Two Sentences To Keep My Head Above Water

June 27th, 2024

This year, and for the past month specifically, it’s been hard for me to write stuff.

Not my fiction stuff. That stuff is going strong. I’m in my vampire era and loving it.

No, I’m talking about the real stuff I write here on the internet. I’m not treading water; I’m doggy paddling out here.

It’s not a lack of ideas; I think of at least three things I want to write about every day. It’s the fact that most of these ideas feel negative in nature, like I don’t have any solutions or cute and hopeful takes on them, and the last thing I want to do is contribute to that overwhelmingly dark vibe right now.

So today I just want to share two sentences I can’t get out of my head.

The first was said by Jon Stewart a few weeks ago on his show. While righteously raving (that’s kind of his thing), he distilled this particular rant into the perfect thought:

“We are all living in one reality.”

He said this in response to the common refrain that, in our country today, Americans are “living in two separate realities.”

That just isn’t the truth. Facts do exist. Things have actually happened and things will continue to actually happen. There are things that happen where it doesn’t matter whether or not you believed they happened; they happened regardless.

That is the one reality. And we get duped by the dumbest tricks.

Remember in high school, when that one guy promised everyone free snacks from the vending machines but only if they voted for him to be class president?

And remember how we voted for him, and then we still had to pay for our snacks, because we were idiots and had no idea how vending machines work?
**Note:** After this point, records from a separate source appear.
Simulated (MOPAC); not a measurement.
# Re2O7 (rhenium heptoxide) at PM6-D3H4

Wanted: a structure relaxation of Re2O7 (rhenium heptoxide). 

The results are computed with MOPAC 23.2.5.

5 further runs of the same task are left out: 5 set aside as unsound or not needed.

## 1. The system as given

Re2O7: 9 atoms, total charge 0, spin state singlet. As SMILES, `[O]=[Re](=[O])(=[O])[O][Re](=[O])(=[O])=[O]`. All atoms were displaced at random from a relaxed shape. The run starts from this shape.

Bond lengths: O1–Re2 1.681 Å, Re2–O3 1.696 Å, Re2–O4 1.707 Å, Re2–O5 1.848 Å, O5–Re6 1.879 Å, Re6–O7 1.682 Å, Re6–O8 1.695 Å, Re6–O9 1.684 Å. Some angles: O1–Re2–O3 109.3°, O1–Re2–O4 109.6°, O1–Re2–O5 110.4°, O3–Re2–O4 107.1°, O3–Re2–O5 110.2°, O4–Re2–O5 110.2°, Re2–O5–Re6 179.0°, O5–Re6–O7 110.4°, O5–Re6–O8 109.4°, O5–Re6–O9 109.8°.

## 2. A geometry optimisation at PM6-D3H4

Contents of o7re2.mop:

It was actually a good lesson to learn then; we were kids and our brains weren’t fully formed yet.

But this exact scenario is happening in real-life adult politics right now and real-life adults (I met a man in his sixties last week who legitimately believes his candidate is going to eliminate all taxes on my earned income and wrote as much) believe this, against all logic, reason and, frankly, sanity.

What the fuck happened? How have we not collectively evolved to outsmart the high school schemer?

There is only one reality.

And if we can’t all get on this singular existential track, society, democracy, and humanity is going to jump off the rails, explode and extinguish themselves.

I said something earlier about not wanting to be negative (sorry!) so I’ll share the second sentence now, by one of my favorite writers, Brian Klaas:

“We control nothing, but influence everything.”

There is nothing more important to me than these six words when it comes to living a meaningful life.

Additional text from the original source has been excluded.